In the case of stores provided under Schedule ' B', the contractor shall bear the cost of loading, transporting to site, unloading, storing under cover as required, assembling and joining the several parts together as necessary and incorporating and fixing these stores and materials in the works, including all preparatory work of whatever description as may be required, and of closing, preparing, loading and returning empty cases or containers to the place of issue without any extra charge."
Condition No. 33, so far as is material, runs thus :
" Condition 33--Stores and Materials on site :
Stores and materials required for the works are to be deposited by the contractor only in places to be indicated by the Engineer-in-charge ......

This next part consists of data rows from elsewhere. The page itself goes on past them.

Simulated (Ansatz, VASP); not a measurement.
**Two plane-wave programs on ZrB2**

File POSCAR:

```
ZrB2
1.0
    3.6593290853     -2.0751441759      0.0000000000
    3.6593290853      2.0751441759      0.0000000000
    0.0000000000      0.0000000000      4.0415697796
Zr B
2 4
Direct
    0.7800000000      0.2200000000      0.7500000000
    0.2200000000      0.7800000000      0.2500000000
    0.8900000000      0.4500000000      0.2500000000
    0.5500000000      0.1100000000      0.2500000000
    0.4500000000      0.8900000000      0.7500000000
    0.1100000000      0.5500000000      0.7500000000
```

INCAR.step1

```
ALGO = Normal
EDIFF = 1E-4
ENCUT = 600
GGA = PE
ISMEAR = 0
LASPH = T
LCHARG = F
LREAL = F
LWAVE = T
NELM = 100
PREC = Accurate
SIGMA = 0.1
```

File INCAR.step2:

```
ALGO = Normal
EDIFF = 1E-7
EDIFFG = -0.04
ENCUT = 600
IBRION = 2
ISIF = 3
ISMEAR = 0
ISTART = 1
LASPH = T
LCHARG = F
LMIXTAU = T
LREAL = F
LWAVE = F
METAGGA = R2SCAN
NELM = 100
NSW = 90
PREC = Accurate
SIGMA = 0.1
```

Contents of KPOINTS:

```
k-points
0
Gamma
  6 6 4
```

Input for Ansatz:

All stores and materials brought to the site shall become and remain the property of Government and shall not be removed off the site without the Prior written approval of the G.E. But whenever the works are finally completed, the contractor shall at his own expense forthwith remove from the site all surplus stores and materials originally supplied by him and, upon such removal the same shall revest in and become the property of the contractor. All Government stores and materials issued to the contractor for incorporation or fixing in the works and which, making due allowance for reasonable wear and tear and/or waste, have not on completion of the works been so incorporated or fixed shall be returned by the contractor at his own expense to the place of issue.
Surplus stores and/or materials returned by the contractor will be credited to him at a price not exceeding that at which the said stores and materials were originally issued to him but due consideration shall be given to and allowance claimed by Government in respect of any depreciation or damage suffered by the stores and/or materials whilst in the custody of the contractor."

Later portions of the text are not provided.